The Audit Committee
The Board of Directors appoints an Audit Committee to assist it in the performance of its supervisory duties. The Board appoints from among its members at least three members to the Committee. These members shall have the qualifications necessary to perform the responsibilities of the Audit Committee. The members of the Audit Committee shall be independent of the company and at least one member shall be independent of the company’s significant shareholders.
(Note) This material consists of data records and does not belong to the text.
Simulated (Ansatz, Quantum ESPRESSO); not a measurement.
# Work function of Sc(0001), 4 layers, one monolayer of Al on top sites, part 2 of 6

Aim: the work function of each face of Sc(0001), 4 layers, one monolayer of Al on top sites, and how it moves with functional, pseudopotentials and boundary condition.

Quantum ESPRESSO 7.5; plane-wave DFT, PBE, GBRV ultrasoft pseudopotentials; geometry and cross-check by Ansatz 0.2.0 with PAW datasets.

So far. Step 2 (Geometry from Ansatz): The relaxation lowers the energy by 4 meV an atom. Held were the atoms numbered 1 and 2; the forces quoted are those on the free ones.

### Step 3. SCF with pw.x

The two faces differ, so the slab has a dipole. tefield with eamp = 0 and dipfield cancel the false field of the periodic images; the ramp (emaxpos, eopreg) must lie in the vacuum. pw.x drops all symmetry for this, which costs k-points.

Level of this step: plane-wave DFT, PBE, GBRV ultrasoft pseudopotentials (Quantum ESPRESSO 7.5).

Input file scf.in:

The Board defines the duties of the Audit Committee in the charter confirmed for the Committee. The Audit Committee monitors among other things the reporting process of financial statements and interim reports, supervises the financial reporting process, and monitors and evaluates the efficiency of the internal control, internal audit and risk management systems. Furthermore, the Committee manages the descriptions of the main features of the internal control and risk management systems pertaining to the financial reporting process, monitors the statutory audit of the financial statements and consolidated financial statements, evaluates the independence and resources of the statutory audit firm, and prepares the proposal for resolution on the election of the auditor. Moreover, other duties of the Audit Committee include e.g. reviewing the financial position and procurement processes of the company, evaluating the compliance with laws, regulations and ethical principles and monitoring the company’s credit position and taxation. The Audit Committee also reviews the company’s Corporate Governance Statements and reviews and resolves any special issues raised by the Board of Directors that fall within the competence of the Audit Committee.
The Chairman of the Audit Committee convenes the Committee four times a year. The Audit Committee reports its measures resolved upon on the Committee’s meetings regularly to the Board.
The Audit Committee Members
On 20 April 2021, in its constitutive meeting convening after the Annual General Meeting, the Board of Directors decided to appoint Mr. Tuomo Vähäpassi (chairman), Ms. Reija Laaksonen and Mr. Antti Mäkelä as the members of the Audit Committee. All members of the Audit Committee are independent of the company and independent of significant shareholders.